SMH on Winners & Losers - first, the Winners:
Bill Shorten He might not become prime minister, but the Opposition Leader has outperformed expectations and looks strongly placed to keep his job... (he's) widely believed to have outperformed Mr Turnbull over the past eight weeks and might yet take the top job in the future. 

Nick Xenophon Australia, meet your new Senate king-maker... Turnbull will spend a lot of the next three years negotiating with the Senate crossbench, and Xenophon is likely to be his first call. Already we know he is uncertain on a number of key measures.
 
Pauline Hanson The controversial former member for Oxley looked almost certain to gain a Senate spot on Saturday night as counting continued... "People want Australian values, they want their culture, they want their way of life..."  
Linda Burney  ...is set to become the first Indigenous woman elected to the House of Representatives.  She paid tribute to the multicultural community and said the area was "back in the hands of Labor" after a loss to the Liberals in 2013. 
And the Losers:
The Australian Electoral Commission After the 2013 Western Australia Senate election debacle, Electoral Commissioner Tom Rogers said voters could be confident of a smooth election process this year... 

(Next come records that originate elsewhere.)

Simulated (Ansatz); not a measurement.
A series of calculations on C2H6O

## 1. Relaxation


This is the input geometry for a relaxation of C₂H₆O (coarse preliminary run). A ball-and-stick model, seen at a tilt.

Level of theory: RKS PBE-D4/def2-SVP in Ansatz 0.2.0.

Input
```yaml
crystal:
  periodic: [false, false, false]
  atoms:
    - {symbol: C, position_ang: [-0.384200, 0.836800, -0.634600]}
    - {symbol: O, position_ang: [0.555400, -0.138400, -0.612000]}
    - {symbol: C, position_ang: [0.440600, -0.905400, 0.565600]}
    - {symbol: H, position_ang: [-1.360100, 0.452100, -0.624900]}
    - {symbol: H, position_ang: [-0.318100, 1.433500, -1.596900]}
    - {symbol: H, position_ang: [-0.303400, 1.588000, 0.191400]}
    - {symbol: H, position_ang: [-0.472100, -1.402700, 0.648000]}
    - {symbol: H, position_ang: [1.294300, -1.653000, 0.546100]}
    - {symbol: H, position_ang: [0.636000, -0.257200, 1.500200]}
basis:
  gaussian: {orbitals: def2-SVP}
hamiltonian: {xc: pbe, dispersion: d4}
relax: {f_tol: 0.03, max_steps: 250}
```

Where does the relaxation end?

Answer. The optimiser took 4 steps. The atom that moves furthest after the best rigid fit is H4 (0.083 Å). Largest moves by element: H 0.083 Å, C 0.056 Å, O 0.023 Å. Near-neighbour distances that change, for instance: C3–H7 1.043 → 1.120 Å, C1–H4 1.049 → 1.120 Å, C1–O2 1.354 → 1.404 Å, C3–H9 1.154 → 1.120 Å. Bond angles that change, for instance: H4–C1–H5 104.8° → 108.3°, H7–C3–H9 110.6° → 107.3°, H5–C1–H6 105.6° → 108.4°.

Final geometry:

AP on the new Age of Uncertainty:
Delivering a unified government may be tough... The likeliest scenarios point to a slim coalition victory or a dreaded hung parliament, which could prompt yet another election. Shorten, who surprised most analysts by rallying a higher than expected number of voters to his Labor Party, accused Turnbull of failing to deliver on his promise of a united government. "It is pretty ironic - (Turnbull) was promising rock-solid guarantees of stability..." The uncertainty is troublesome, with Turnbull acknowledging he was worried that any perception of instability while the vote was sorted out could harm Australia's triple-A credit rating.


The Australian renders the Murdochian appraisal:
What we have ... is precisely the sort of inconclusive outcome capable of doing the nation greatest harm. (Turnbull) remains caretaker Prime Minister, hoping to assemble a government with the thinnest of majorities (Shorten) is further from the ultimate prize but strutting triumphant at the damage ... Turnbull is wounded, perhaps fatally, and he must be seen as the architect of his own trauma. 
Over the past decade the Coalition was given a masterclass in how to fritter away political capital as Labor knifed leaders and was forced into minority government, before it was subsequently defeated in a landslide. Yet, seemingly inured against these lessons, Mr Turnbull tore down Tony Abbott... It is impossible to overlook what appeared to be vengeance in some of the marginal seat results ... There will be many questions asked about the Coalition’s strategy including the election timing, double dissolution plan, campaign length and campaigning tactics.
It should be noted that despite all the torch carrying for Abbott, The Australian at least concedes that the roots of malaise existed before Turnbull's rise: 
As our editor-at-large Paul Kelly has argued in his book Triumph and Demise and in these pages over recent times, we face an unravelling crisis in government. “The trust between the political system and the people to sustain ambitious policy may now be severed,” Kelly wrote two years ago when Mr Abbott was prime minister. “Disillusionment in the community may be matched by deadlock in the parliament.” 
http://www.theaustralian.com.au/opinion/editorials/disruption-ahead-as-voters-reject-political-contortions/news-story/01b682920563201e11c2e65dffd6dd46


SMH again on how Marriage Equality will be one of a number of positive policy outcomes forestalled by the poll results: 
So unless something gives ... the possibility of that most benign and modest of reforms will be kicked off into the next term ... Australia will continue to lag... behind even Argentina, Brazil, and Colombia. 
Despite 70 per cent of Australians supporting marriage equality... Despite many Australians just wanting it to be done with so we can stop talking about it, we will talk about it for years to come. Despite there now being three gay members in the House – and all of them Liberal – the election's big winners are those few who can't abide the gays being wed. 
Labor ... The Greens ... Nick Xenophon (oppose) the plebiscite... that likely means 39 votes against a plebiscite in a Senate of 76. It won't matter that Hinch, who supports marriage equality, will back a plebiscite or that Hanson, who opposes equality, will too. 
On current numbers, the plebiscite is cooked. The delaying tactic dreamt up by Tony Abbott in a desperate bid to keep his job will mean that Australia will keep both its ban on same-sex couples getting married and the ridiculous compulsory government announcement at straight weddings that gay couples cannot join the club.